Sky Vegetables has a strong community vision and deep understanding of the value of space and communication in an urban environment. They came to me looking to innovate in the rooftop agriculture space through the medium of advertising. I developed concepts that involved both economic models and rendered examples of how and where these rooftop garden advertising systems might work. I helped them develop a plan to combine advertising with roof top agriculture by carefully looking at billboard regulations and public greening incentives. Working closely with the City of San Francisco, property owners of the 12th Street Garage and seven other properties in the Bay Area, Whole Foods, Royal Motors car dealership and the team at Sky Vegetables, we created a proposal that would make rooftop greenhouses immediately viable.
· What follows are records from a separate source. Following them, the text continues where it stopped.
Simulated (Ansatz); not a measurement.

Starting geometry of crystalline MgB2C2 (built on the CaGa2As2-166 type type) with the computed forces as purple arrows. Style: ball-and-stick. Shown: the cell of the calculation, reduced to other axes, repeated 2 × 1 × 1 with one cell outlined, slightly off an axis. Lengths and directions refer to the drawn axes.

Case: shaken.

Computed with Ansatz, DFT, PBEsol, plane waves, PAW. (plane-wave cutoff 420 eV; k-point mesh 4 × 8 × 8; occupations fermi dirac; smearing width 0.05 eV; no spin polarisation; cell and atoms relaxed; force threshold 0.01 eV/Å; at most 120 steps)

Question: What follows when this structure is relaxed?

The 12th Street Garage sits near the highway overpass, prime real estate for billboards that would normally command up to $25K / month in revenue with massive city fees paid. Building a greenhouse on the roof and positioning LED mesh within the greenhouse, creates an billboard within the greenhouse, warms the greenhouse without delivering spectrums of light that will upset the plants cycles and is readable from the highway. Because the advertisement is indoors, it cannot be taxed in the same way as outdoor traditional billboard advertising.
A second strategy developed was building massive vertical gardens on the sides of buildings using native perennial plants to create large scale messaging. I may not agree with the advertising world on most of their ethics in terms of civic beautification, but these projects worked economically and made high density urban agriculture financially viable the day they go up.